At Carnegie, Summer Scholar Ari Benjamin (Williams College) and Research Scientist Muhtar Ahart, along with collaborators from Los Alamos National Laboratory applied Brillouin scattering techniques to investigating polymer behavior at high pressure, and succeeded in measuring the acoustic properties of KelF-800 to 85 GPa. Using information on the pressure evolution of longitudinal and transverse acoustic modes, the group was able to determine a full range of elastic properties for KelF-800. These challenging experiments yielded data on the C₁₁ and C₁₂ modulii, bulik, shear and Young's modulii, as well as the density of the material with pressure, which allowed a determination of the equation of state.

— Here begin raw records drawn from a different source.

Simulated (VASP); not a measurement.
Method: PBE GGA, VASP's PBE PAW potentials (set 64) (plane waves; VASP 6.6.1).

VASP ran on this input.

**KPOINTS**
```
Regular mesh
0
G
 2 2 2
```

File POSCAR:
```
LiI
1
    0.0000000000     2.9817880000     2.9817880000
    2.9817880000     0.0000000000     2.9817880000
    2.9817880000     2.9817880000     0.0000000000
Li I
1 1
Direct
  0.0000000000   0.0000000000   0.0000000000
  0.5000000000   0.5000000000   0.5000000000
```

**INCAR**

Previous investigations on polymeric materials had only reached 20 GPa, so the current work provides new insights on the behavior of polymers at very high compression. The results of the current work show that, over the pressure range up to 85 GPa, the data on KelF-800 is best described in two separate pressure regimes, which correspond to the material before and after the collapse of the free volume (Fig. 1). Prior to the collapse of free volume, most polymers will behave similarly, but at higher pressures, after the collapse of the free volume, polymers will tend to behave much more like conventional crystalline solids [A. Benjamin et al., J. Chem. Phys 137, 014514 (2012)].